Thursday, October 25, 2007

Revisit: Plone/Zope is certainly doing alright

Around 13 months ago, just after I moved back to the U.S., I wrote a blog post saying "Zope ain't doing so bad."  It was written just after a small European consultancy made a surprise shift away from Zope, leaving some core supporters in the dark. I felt then that Zope was doing alright, as shown by Martijn Faassen's storytelling and Plone's demand.

A little over a year has passed, and what's the verdict?  Well, Plone 3 is out and is, frankly, kicking ass.  Sure, it's software gumbo, but the software is just an artifact of the community, which is smokin'. Grok has attracted a real, real community and has a positive attitude, especially towards the initial experience.

And now there's Repoze, about which Chris McDonough recently wrote:

I was not happy about continuing to be a Zope developer. Now I'm better.

I'll be writing more about Repoze, what it is (and isn't), and why it matters.  For now, as Chris said, we can talk about Zope without having to deny that we farted.

9:54:15 AM   comment []   

Web CMS Trends: So much for my theory

CMSWatch just wrapped up the (for-fee) Web CMS Report 2008 and, right off the bat, I can see long-standing assumptions changing:

Trend #1: A Return to Coupled Production and Delivery

There goes my theory.  For years I've said that Plone has to get out of the content delivery business and make it clear, in its positioning statement, that Plone is for content management. The CMS market had been organized into a split between management and delivery.  Namely, Pager Guy wants some boring stack to get his 5 nines of uptime using a stack he already knows.

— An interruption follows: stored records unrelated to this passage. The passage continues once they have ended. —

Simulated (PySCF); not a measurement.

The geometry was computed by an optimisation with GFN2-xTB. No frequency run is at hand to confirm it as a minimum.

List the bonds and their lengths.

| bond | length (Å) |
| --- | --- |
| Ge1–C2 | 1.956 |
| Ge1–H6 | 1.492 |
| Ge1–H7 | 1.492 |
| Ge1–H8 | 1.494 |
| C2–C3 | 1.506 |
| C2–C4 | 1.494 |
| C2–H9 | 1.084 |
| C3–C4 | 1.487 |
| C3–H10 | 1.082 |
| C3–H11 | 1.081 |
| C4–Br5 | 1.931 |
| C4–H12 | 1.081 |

Well well, the market seems to want the New New Thing.  Meaning, interactive pages and user-contributed content.  Meaning, what Zope/Plone has always been about.  Back to the future, eh?

Good to see SOAP getting it come-uppance.  Good also to see a recognition that content-as-XML is starting to matter some (coarse-grained) on the way to mattering more (fine-grained).  Perhaps it is time to think of XML as our issue.  Most of the time it feels like our first response is "XML is vaporstupid", then the next response is, "Sure, we do XML because ZPT can generate XML, knock yourself out on that and good luck."

But, I'm a broken record on this.  Seems like the market might be also.

Kind of funny the reaction about "JCR Indifference" and the real motivations at play there.

And finally, a point about our role in the drama.

And as you might expect, most innovation happens at the lower and middle tiers of the marketplace.

At the Plone Conference 2007 in Italy a couple of weeks ago, during my talk I mentioned my standard "Plone is in the $50-$250k deal size arena."  Someone challenged me on that, saying: "That is way, way bigger than anything we do."  I had to point out that I meant where we fit in the commercial CMS market, where deals are measured as 1/3 software, 1/3 hardware, 1/3 consulting.

I have always thought that Plone was in the very top of the middle tier.  Software-wise, the addition of features such as versioning in Plone 3.0 move it closer to the bottom of the upper tier, although Plone's ecosystem can't yet support all the "whole product" stuff needed to thrive there.

But let's talk turkey about what that space means.  From Jeff Potts' notes on Tom Austin's recent Gartner keynote we see:

...Average spend on content management is $475,000 for 250 users.

Woooooo doggies.  And that's filed under the heading "Basic Content Services (BCS)" with a first bullet of "Good enough is good enough".